We’d never suggest that you shouldn’t pay the fifty bucks a month to have an alarm system and automated alert service. It’s a good investment and a reasonably effective deterrent. The reality is, though, that its highest level of effectiveness may just be that sign on your lawn.
Again, that doesn’t mean it isn’t worth the cost. Deterrents are deterrents. It’s important to realize that that’s all alarm systems can be sometimes. Most (retired, we assume) burglars will tell you that if no one’s home, they easily have a few minutes to grab what they can and leave even if an alarm is blaring. Law enforcement response times can be upwards of 40 minutes in busy, heavily populated areas.
The primary effect of an alarm is to, well, rob any would-be robbers of their silence and ability to operate in secrecy. That’s a powerful thing, to be sure. And given the choice between the house with a security system sticker in the window and the one next door without one, they’ll almost always opt for the easier heist.
So what are other effective deterrent means to secure your home, possibly to supplement an alarm?
That sign we just talked about in the window? You might find that a “Beware of the dog,” sign alongside it is pretty effective and turning away would-be thieves. Who wants to deal with an angry canine in the dark, even if it’s your loving golden retriever that your kids use as a pillow? Remember, no one knows what’s behind a door. A big bark is enough to turn most intruders away (plus, if someone were to try to invade your home while you were there, a dog would let you know much earlier than an alarm).
Keep in mind that most burglars want to operate in secrecy and meet little resistance; most will pick the easiest target that affords them the opportunity to hide. You can do a few things right now that will make that job a lot more difficult for them.
For one, open up your landscaping. Shrubs near the windows are pretty much a cat burglar’s dream come true. They can hide behind them and pry open a window without being seen.
Getting across the yard in the dark to that window – which you’re hopefully considering removing that shrub from – is another task you can make more difficult with an open, flat yard. Consider some simple outdoor lighting. It can even be string lights over a patio or something tasteful. And if you need to have shrubs, be sure to keep them trimmed regularly.

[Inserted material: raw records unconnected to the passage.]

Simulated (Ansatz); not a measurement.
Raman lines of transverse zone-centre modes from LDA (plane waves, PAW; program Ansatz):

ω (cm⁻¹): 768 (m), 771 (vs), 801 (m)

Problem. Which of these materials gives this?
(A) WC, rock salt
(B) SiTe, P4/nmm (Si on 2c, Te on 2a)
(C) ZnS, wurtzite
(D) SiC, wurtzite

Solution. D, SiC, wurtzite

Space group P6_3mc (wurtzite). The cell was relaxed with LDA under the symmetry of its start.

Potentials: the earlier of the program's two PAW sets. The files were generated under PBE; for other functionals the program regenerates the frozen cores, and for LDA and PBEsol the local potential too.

Motion-detecting floodlights are another good way to force a would-be thief to reconsider trying to enter your home. Most people have them around the front and back of the house, and that’s a good idea. Consider putting them at the corners too. They’re not that expensive, nor are they complicated to wire up or mount. Since they’re motion-sensitive, they’re not going to turn on without a good reason, and ideally you won’t even know they’re there most of the time.
Cameras, or even dummy cameras, are a good deterrent as well. Granted, they’re not as likely to yield actionable evidence in the event of a break-in, but they’re good to have all the same. At the very least, you don’t just sent the officer away with nothing but your statement. And there’s the deterrent factor to keep in mind as well. Why risk being caught if you could break into the house next door and get away with it?
As a final note, there are a couple precautions you can take as everyday tasks to minimize your risk to being a victim of a break-in. The first is that most crimes are opportunistic in nature, with risk-to-reward being a consideration of most criminals. A person in the home is a lot harder to deal with than an empty house, so if you can, try to leave a car in the driveway whenever possible. When you go on vacation, leave your spouse’s car there. If you have to fly, take an Uber to the airport. If you have a car that dies one day, leave it in the driveway (as long as it doesn’t look junky and annoy your HOA). The reason we’re going out of our way to suggest this is because cars in the driveway, or the implication that people are in the home, is one of the strongest deterrents to burglars by their own admission.
Speaking of people in the home, when you’re gone, leave a light or two on and have the TV on. It’s not going to drive your power bill up much, and may give off the impression that someone is home.
Finally – and this is important – break down and dispose of your package boxes. You might have only bought a set of $40 shelves from Walmart, but nothing screams, “Rob me because I just bought a big-ticket item” quite like a big box by the curb waiting for recycling to pick it up. This is especially important around the holidays, when a lot of people leave their gift item boxes by the curb at trash day. Your new TV? The X-Box you bought your teenager? All suggest you have valuable items that are ripe for a quick grab-and-dash.